S522, Kewley-Port

Spring , 2008

**Assignment #11 **(20 Points)

Specific Assignment on KLATT Synthesis, Week 11, due 4/2

The KLATT synthesizer can be simplified as the cascade of three filters, noted in z-transforms as

P(z) = S(Z)T(Z)R(Z)

In this assignment you are asked to interpret the description of each filter in terms of the notation used in the course, and implement the filters in Matlab. Pezdemo, fdatool or any Matlab commands may be used for any part of this assignment. Use T = .0001 s (FS = 10000 Hz) as the sample rate.

1. Start with R(Z) the easiest. Write down the system function, R(z), in the standard formant, and draw the system block diagram. Hand in the pole/zero plot and the magnitude spectrum.

2. Now try T(Z) for a single resonator, F=1000 Hz and BW = 50 Hz as shown in Fig. 5. Carefully calculate the A, B, and C coefficients. Write down the system function and draw the system block diagram using our notation instead of KLATT's. Factor the denominator into two components in the polar notation and plot the pole/zero diagram. Also calculate the rectangular coefficients. Calculate and print out the magnitude spectrum of your resonator including the A coefficent and check it against that of Fig. 5. Also print the impulse response. On the print outs explain the method you used to calculate the magnitude spectrum and impulse response of your filter (or turn in the Matlab script).
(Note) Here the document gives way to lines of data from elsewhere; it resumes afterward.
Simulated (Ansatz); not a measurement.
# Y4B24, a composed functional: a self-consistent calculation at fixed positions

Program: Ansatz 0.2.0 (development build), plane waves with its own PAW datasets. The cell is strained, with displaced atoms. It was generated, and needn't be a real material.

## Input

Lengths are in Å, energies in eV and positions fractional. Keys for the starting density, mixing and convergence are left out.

3. Implement S(Z). Calculate and hand in the B and C coefficients for the pole, and coefficients A', B' and C' for the anti-resonator using Klatt's Eq. (4) & (5). Write out the system function, S(z), for these coefficients. Using Matlab, check that the output impulse response of the filter is the glottal waveform with the shape shown at top Fig. 7. Keep a lot of precision in calculating your zero coefficients or you will not get the glottal waveform in Fig. 7. Print your glottal waveform.

4. Now, implement the full P(Z) filter from all filter coefficients from 1, 2 and 3. Write out the full P(Z) system equation (i.e. multiply out the CSOS sections) and the difference equation for y(n). Print out the magnitude spectrum and the impulse response for P(Z).

{Updated on 3/23/08}